Sk_sndbuf is the size of the send buffer and is set with the SO_SNDBUF socket option.

int sk_sndbuf; Sk_flags contains the values of the socket options SO_BROADCAST, SO_KEEPALIVE, and SO_OOBINLINE. Next, sk_no_check contains the value of the SO_NO_CHECK socket option and indicates whether to disable checksums. Sk_debug holds the SO_DEBUG socket option and sk_rcvtstamp holds the SO_TIMESTAMP socket option.

unsigned long sk_flags;
char sk_no_check;
unsigned char sk_debug;
unsigned char sk_rcvtstamp;

The value in the next field indicates whether to send large TCP segments. Sk_route_caps is the route capabilities, NETIF_F_TSO.
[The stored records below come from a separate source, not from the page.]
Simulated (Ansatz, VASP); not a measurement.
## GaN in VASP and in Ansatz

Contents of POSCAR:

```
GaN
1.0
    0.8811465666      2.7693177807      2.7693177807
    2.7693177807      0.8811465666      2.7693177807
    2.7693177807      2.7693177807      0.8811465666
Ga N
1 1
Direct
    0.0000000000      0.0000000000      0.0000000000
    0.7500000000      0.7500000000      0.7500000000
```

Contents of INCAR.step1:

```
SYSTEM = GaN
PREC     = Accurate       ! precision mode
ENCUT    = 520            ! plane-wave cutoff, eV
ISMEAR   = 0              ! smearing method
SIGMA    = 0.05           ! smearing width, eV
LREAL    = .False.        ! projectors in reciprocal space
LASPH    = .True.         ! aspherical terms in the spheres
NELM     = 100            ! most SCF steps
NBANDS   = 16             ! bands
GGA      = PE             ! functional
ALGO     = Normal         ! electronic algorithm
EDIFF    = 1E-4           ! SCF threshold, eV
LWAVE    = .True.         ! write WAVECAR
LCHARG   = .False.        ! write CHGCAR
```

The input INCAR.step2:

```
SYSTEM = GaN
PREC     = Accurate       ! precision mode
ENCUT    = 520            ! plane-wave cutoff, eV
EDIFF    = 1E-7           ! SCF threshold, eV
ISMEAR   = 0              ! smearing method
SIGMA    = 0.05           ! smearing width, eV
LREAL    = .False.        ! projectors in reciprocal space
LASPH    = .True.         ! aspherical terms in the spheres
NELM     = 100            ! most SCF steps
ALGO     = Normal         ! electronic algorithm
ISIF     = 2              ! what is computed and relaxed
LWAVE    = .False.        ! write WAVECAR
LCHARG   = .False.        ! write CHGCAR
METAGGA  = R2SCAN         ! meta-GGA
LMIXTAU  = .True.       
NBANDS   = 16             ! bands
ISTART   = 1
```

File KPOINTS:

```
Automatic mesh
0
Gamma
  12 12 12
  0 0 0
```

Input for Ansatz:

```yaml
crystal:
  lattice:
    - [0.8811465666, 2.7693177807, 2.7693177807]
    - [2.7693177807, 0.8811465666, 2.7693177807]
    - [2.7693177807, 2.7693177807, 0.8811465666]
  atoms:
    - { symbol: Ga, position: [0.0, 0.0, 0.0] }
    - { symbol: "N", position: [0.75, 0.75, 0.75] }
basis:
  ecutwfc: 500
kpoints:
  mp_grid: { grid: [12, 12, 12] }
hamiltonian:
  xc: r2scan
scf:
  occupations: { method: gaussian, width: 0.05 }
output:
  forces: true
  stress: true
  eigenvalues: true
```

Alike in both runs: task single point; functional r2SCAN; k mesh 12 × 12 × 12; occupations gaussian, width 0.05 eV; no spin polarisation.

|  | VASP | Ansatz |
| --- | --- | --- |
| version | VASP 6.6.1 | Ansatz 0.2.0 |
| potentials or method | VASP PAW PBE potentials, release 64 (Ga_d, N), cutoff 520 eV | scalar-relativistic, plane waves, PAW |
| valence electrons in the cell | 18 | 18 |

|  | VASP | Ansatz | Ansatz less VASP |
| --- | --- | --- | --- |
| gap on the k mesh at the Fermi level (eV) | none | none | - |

unsigned char sk_no_largesend;
int sk_route_caps;

The value of sk_lingertime is set to TRUE if the SO_LINGER socket option is set. Sk_hashent contains a hash entry for several tables. The next field, sk_pair, is for the socket pair call and is not used for TCP/IP.

unsigned long sk_lingertime;
int sk_hashent;
struct sock *sk_pair;

The next field, sk_backlog, is the socket backlog queue. It is always used with the individual socket lock held. It requires low latency access.

struct {
struct sk_buff *head;
struct sk_buff *tail;
} sk_backlog;

This lock is for the six callback functions at the bottom of the sock structure.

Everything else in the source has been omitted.